[PATCH 03/18] drm/amdkfd: CRIU Introduce Checkpoint-Restore APIs

Felix Kuehling felix.kuehling at amd.com
Mon Aug 23 18:57:36 UTC 2021


Am 2021-08-19 um 9:36 a.m. schrieb David Yat Sin:
> From: Rajneesh Bhardwaj <rajneesh.bhardwaj at amd.com>
>
> Checkpoint-Restore in userspace (CRIU) is a powerful tool that can
> snapshot a running process and later restore it on same or a remote
> machine but expects the processes that have a device file (e.g. GPU)

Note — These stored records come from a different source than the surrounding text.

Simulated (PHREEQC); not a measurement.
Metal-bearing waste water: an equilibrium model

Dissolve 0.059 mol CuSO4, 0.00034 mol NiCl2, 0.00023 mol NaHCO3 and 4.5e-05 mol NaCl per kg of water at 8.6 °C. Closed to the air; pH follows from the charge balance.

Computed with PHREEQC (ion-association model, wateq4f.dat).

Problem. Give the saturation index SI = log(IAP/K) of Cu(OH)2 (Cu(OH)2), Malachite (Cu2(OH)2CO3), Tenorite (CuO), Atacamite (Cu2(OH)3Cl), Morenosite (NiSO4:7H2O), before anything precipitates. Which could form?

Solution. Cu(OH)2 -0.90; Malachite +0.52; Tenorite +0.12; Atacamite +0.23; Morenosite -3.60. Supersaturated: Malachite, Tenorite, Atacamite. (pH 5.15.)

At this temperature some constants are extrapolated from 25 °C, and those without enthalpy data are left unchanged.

> associated with them, provide necessary driver support to assist CRIU
> and its extensible plugin interface. Thus, In order to support the
> Checkpoint-Restore of any ROCm process, the AMD Radeon Open Compute
> Kernel driver, needs to provide a set of new APIs that provide
> necessary VRAM metadata and its contents to a userspace component
> (CRIU plugin) that can store it in form of image files.
>
> This introduces some new ioctls which will be used to checkpoint-Restore
> any KFD bound user process. KFD doesn't allow any arbitrary ioctl call
> unless it is called by the group leader process. Since these ioctls are
> expected to be called from a KFD criu plugin which has elevated ptrace
> attached privileges and CAP_SYS_ADMIN capabilities attached with the file
> descriptors so modify KFD to allow such calls.
>
> (API redesign suggested by Felix Kuehling and implemented by David Yat
> Sin)
>
> Signed-off-by: David Yat Sin <david.yatsin at amd.com>
> Signed-off-by: Rajneesh Bhardwaj <rajneesh.bhardwaj at amd.com>
> (cherry picked from commit 72f4907135aed9c037b9f442a6055b51733b518a)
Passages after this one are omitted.